NEW YORK/CHICAGO (Reuters) - The Illinois Supreme Court on Friday voided the state’s 2013 pension reform law, in a ruling hailed as a win for retired state workers and public employees, but one that also raises the prospect the state’s dire finances will deteriorate further.
Illinois has the worst-funded pension system and the lowest credit ratings of all 50 states and has contended that pension costs are making it difficult to fund services such as healthcare and public safety.
The 2013 law was aimed at easing a $105 billion unfunded pension liability and the state’s annual pension contributions.
“Crisis is not an excuse to abandon the rule of law,” the supreme court said in its ruling. “It is a summons to defend it.”
The court said that while Illinois faced significant financial challenges, it had an obligation to ensure the state constitution, which protects public worker pensions, was followed.

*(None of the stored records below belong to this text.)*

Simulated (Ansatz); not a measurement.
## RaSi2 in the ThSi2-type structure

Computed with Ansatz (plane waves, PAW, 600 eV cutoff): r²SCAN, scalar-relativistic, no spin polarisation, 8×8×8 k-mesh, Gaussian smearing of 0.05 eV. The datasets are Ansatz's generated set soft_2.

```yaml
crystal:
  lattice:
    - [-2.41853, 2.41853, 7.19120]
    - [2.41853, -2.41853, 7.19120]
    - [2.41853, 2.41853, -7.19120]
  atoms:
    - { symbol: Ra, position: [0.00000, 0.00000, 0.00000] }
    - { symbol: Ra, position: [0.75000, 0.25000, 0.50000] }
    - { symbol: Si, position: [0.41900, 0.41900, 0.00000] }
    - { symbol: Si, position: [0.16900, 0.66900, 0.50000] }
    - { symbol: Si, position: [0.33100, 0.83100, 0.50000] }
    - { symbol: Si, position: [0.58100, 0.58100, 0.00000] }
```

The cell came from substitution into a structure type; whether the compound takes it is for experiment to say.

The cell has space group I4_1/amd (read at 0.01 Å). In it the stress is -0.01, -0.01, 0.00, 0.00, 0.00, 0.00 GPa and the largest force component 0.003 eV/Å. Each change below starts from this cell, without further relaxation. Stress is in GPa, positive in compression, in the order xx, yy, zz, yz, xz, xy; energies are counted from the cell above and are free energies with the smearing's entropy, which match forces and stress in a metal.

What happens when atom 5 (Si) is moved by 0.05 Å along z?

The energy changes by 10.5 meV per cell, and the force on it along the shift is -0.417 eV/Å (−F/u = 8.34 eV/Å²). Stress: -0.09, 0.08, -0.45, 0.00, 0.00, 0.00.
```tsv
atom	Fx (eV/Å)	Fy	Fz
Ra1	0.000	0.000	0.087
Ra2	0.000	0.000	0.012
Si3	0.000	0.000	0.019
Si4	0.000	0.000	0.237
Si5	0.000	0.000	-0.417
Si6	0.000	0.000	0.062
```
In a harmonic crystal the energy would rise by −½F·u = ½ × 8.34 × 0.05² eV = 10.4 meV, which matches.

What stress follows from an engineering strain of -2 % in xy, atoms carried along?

The state had contended the legislature was entitled to invoke police powers, in which a state has authority to make changes for the good of its citizens, to solve a fiscal emergency. However, the court called the state’s “police powers” defense “fatally flawed.”
The ruling was a victory for unions who had fought to protect pensions.
“We are thankful that the Supreme Court has unanimously upheld the will of the people, overturned this unfair and unconstitutional law, and protected the hard-earned life savings of teachers, police, fire fighters, nurses, caregivers and other public service workers and retirees,” said Michael T. Carrigan, president of Illinois AFL on behalf of the We Are One Illinois union coalition.
Some Illinois state bonds fell following the ruling, with general obligation bonds falling to 105.901 cents from 109.983 cents. Chicago bonds maturing in 2021 fell to 96.384 cents, down from 99.300 cents.
“The court’s ruling could be the correct ruling of the law, but it’s not a feasible solution,” said David Tawil, president of Maglan Capital, New York, who does not own Illinois municipal bonds. “Eventually there is going to be a restructuring.”
Illinois’ reform law, enacted in December 2013, reduced and suspended cost-of-living increases for pensions, raised retirement ages and limited salaries on which pensions are based.
A state legislative commission reported in November that without the 2013 law, pension payments would jump to $7.6 billion in fiscal 2016 from $6.8 billion this year, reaching $16.3 billion in 2045. The unfunded liability would climb as well, topping out at $128.7 billion in 2029.
Governor Bruce Rauner, a critic of the 2013 law, has proposed his own pension reform plan that largely relies on a constitutional amendment that must be approved by voters.
Illinois Policy Institute CEO John Tillman said the ruling suggested that raising taxes would be the way to pay for pensions - which he said was a flawed premise.
“Raising taxes will not fix a broken system,” said Tillman. “The pension system is beyond repair, and there will never be enough money to fund it.”
Tillman said a 2011 temporary tax increase generated more than $31 billion, yet 90 cents out of every $1 collected from the tax increase went to pensions - “still was not enough to make the pension system whole.”
The ruling, which was unanimous according to the court papers, could also have negative ramifications for Chicago which cut pensions under a 2014 law and for attempts by the Chicago Public Schools and Cook County to seek benefit cuts to bolster their own retirement systems and relieve budget-busting pressures.
The ruling underscores the difficulty faced by some other states and local governments to rein in pension costs for current and retired workers.
“There are no winners today,” said Ty Fahner, president of the Civic Committee of The Commercial Club of Chicago. “If there’s any good news, it’s that Chicago and Illinois are resilient, and we’ve responded to great challenges before.”